When the best thing that can be said about yet another attempt to recharge James Cameron’s classic sci-fi/action ‘Terminator’ franchise is that it’s not THAT bad compared to past attempts, it’s probably best to retire it. ‘Dark Fate’ is the sixth film in a series that started in 1984 on a shoestring budget and succeeded because of the unbridled imagination of its creator. It’s 1991 muscular sequel, ‘Judgement Day’, is not only an action masterpiece, it changed movies forever with its seamless introduction of computer effects. Its three sequels (‘Rise of the Machines’ in 2003, ‘Salvation’ in 2009, Genisys in 2015) paled in comparison, losing Cameron as an active participant in any substantial way. Cut to present day, ‘Dark Fate’ has been rather unceremoniously dropped in theaters, touting Cameron as producer and story generator, and featuring the returns of both original stars Linda Hamilton and Arnold Schwarzenegger. The end result is a pretty flat retelling of T2 with a few added twists, modern special effects, and a few timely story elements that beg the question of purpose.

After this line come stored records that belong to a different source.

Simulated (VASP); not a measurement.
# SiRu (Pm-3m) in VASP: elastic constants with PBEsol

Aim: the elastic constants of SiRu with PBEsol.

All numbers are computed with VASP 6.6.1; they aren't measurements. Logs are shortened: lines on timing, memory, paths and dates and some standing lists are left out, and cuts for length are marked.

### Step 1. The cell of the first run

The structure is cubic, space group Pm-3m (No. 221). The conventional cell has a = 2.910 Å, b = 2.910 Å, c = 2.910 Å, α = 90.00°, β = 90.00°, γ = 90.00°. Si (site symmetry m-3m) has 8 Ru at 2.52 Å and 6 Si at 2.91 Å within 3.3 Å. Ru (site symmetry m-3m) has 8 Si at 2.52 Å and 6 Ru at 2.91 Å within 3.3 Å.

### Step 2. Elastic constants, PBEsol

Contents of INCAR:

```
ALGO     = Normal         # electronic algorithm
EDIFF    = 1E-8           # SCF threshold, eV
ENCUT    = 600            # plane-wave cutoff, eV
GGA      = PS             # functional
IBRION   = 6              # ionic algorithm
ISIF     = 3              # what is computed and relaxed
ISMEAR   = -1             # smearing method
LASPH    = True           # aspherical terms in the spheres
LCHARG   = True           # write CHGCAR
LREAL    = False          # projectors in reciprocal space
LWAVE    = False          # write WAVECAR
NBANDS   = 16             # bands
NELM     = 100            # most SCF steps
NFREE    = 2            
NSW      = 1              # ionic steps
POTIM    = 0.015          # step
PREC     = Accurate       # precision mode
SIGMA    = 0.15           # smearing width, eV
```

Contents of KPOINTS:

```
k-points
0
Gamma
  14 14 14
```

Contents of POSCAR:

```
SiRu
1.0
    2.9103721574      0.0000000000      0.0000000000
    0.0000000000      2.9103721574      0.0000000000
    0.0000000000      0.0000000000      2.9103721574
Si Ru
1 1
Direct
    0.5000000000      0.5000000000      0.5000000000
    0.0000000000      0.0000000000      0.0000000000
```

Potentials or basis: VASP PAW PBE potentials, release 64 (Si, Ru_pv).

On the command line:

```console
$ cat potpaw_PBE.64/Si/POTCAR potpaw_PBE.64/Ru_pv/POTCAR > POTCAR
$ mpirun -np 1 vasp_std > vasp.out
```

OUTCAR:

Thematically, within the film, and literally, at the box office, ‘Dark Fate’, wrestles with the ideas of the justification of existence. Nullifying the three sequels prior, this movie starts off with some de-aged versions of T2’s main players in a scene that unceremoniously (and laughably) undoes all the work so hard earned by its predecessor, so much so, it seems like a feint. If it’s believed that Cameron had some direct influence on these events then it would seem he didn’t mind what the writers behind ‘Alien 3′ did with the characters he created in another of his masterpieces. It then becomes difficult to engage with the rest of the film, one that wrestles (occasionally pretty effectively in the guise of the grizzled performances by Hamilton and Schwarzenegger) with the drive for living and how to move on after the mission is over.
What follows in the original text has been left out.